By Mark Cartwright, Head of Commercial Vehicle Incident Prevention,
Highways EnglandTelematics is potentially one of our greatest tools for proactively lowering road risk, yet some hauliers and most van fleet operations still eschew it. Of those who do use it, most prioritise tracking and delivery visibility, rather than driver improvement.
It is very hard to quantify how many LCV fleets use telematics but outside the top 200 fleet companies, which collectively run a small proportion of the UK’s 4.6m vans, usage is probably quite low.
The 2021 Commercial Motor survey into the use of telematics showed that usage by hauliers had risen from 69% to 79% since 2019. One in five truck fleets is still not engaging. 90% of those who used it felt it benefitted the organisation, yet for 85% of them its biggest benefit is still in vehicle tracking. Driver behaviour monitoring came in second at 69%, but only 38% felt that a key benefit was preventing collision and reducing road risk. This ties in with some National Highways research conducted in 2022 which found that only 30% of operators were actually using telematics to improve driver performance.
There can be a big difference between ‘driver behaviour monitoring’ and actively improving driver behaviour. Too often fleet monitoring is reactive with the operator using data to find out whether the driver was at fault after an incident. The second is proactive – using data to highlight drivers’ risky behaviours and eliminate them before a collision ever occurs.
Telematics – and the ancillary data streams which can complement them such as proactive camera technologies – are vital for fleet operators to manage their road risk and fulfil their statutory duty of care to drivers and to the public with whom their vehicles share space.
Manufacturers and dealers know well the huge financial and productivity benefits of using the technology to its optimum. Why then are operators allowing this opportunity to evade them?

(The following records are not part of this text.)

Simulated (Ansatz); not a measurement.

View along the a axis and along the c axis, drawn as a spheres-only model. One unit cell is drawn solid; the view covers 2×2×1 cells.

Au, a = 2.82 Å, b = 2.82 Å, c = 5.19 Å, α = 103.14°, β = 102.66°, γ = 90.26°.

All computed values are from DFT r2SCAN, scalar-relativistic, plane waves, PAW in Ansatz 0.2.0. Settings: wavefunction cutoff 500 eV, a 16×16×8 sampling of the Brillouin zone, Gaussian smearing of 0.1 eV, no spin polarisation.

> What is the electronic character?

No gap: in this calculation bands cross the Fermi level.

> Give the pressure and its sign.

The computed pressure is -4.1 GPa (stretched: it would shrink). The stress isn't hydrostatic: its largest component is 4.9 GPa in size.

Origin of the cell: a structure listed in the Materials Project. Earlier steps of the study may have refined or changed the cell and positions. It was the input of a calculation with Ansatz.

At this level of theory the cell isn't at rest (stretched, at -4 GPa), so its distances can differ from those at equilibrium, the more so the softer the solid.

There are three likely reasons. First is the potential for data overload. The second is the difficulty of combining data from different systems in a mixed fleet of vehicles into a single actionable set of insights. And the third is the perception that operators or managers lack the skill or time to invest in driver coaching.
The good news is that manufacturers and dealers can help with all three. The telematics providers who prove most adept at integrating different streams of telematics data into a single dashboard, and making meaningful analysis quick and easy for operators will stand to win this very lucrative part of aftermarket sales.
Consultancy Ptolemus says that 83% of vehicles will come with embedded telematics by 2024, and by 2030 the commercial vehicle telematics market globally will be worth €24bn – a prize worth playing for.
National Highways Head of Commercial Vehicle Incident Prevention Mark Cartwright says: “Not only must we as an industry underline for fleet managers the opportunities they are missing by not using telematics to improve driver behaviour, but there are also opportunities for the industry to pool anonymised data to enhance road safety. For instance, if telematics providers will share anonymised data with National Highways we can potentially identify high-risk zones on the strategic road network, such as where harsh braking tends to occur. This gives us an opportunity to manage such behaviours through engineering and external interventions, making all road users safer.”
AI and machine learning should give operators unprecedented opportunities to capture and distil insights from more data than ever – and the telematics suppliers who focus operator attention on driver performance now can link it directly to electric vehicle sales.
Currently vehicle manufacturers and independent telematics providers are all investing in future proofing their products to aid greater fleet connectivity, with more online services, and the ability to manage electric vehicles.
There is a huge opportunity here for suppliers. Those operators who have focused hard on creating safer, more fuel-efficient drivers are now reaping the benefits when they transfer to their first electric vehicles. Drivers who keep a steady speed with excellent anticipation and smooth, pedal-free transitions maximise electric vehicle’s range and productivity.
Fleet operators do not need to be ready to decarbonise to have a new and compelling reason to engage with driver improvement data. If they use telematics proactively to drive down their collision risk, they will reap the benefits of minimised downtime, better driver retention, lower insurance and repair costs and, of course, lower fuel bills.
What’s more, they’ll be creating the driver workforce that they need to optimise their use of electric vehicles.
Driver behaviour data is therefore the perfect way for suppliers to engage in ongoing dialogue with fleets, add value, enhance their customer relationships and prepare the way for that customer’s transition to decarbonised vehicles.